Like, even, even if other larger right-wing creators don’t wanna talk to me because I’m anime, I wish they would at least showcase the research that I’ve done. Because I think it’s a very important conversation, and it’s very important to show more people.
Malcolm Collins: Okay, so here’s, here’s what I have. So any of our fans who either work at the White House or have connections at the White House I think getting...
Where would you tell them to go for the, the biggest condensed, your research?
Kirsche: My pinned tweet on my Twitter profile is an article of every single source of everything I’ve found researching into Bridge since 2024. The only thing not posted there, because I’m not a journalist, so I don’t know how to go about doing it, is I’ve recorded the monthly meetings Bridge has had, or one of my moderators has when I can’t, [01:16:00] for the last two and a half years.
And I have all of these videos of them saying exactly what they’re gonna be doing, exactly what their plans are, the companies they’re specifically working with, the CEOs and the CMOs and the CFOs that come to these meetings from places like even McCormick, the freaking spice company. Like, I have all of these recordings, and I just, I don’t know what to do with them because I don’t wanna go afoul of, like- Okay, so-
some recording laws- Yeah ... or whatever.

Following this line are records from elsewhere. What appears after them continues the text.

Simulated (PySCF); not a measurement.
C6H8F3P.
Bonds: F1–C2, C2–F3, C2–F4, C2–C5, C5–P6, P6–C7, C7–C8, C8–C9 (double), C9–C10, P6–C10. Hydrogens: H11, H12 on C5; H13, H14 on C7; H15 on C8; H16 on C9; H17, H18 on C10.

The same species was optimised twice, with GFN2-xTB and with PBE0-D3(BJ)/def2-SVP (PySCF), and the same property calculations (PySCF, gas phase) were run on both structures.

Malcolm Collins: We can also... So I tell our fans, send that to anyone you know. Simone we’ve been, we’ve been asked to speak at the White House before, so we’ve, we’ve done that. And- Oh ... we should reach out to our contact there, Simone, just as a task item. We should reach out to our contact there about this to see if we can get them to look into this at all.
Because it could be an interesting win for them.
I’m connected with them.
Simone Collins: Well, I know,
Kirsche: yeah.
Simone Collins: Yeah, it’s- And they’re very big, and they’re often very overwhelmed, so maybe they just need to hear about it from our angle, so we should. Let
Kirsche: me... Maybe, yeah. Yeah.
Malcolm Collins: So I think, I think get Heritage Foundation in front of Bridge. We have connections at, like, Claremont and stuff like that, right?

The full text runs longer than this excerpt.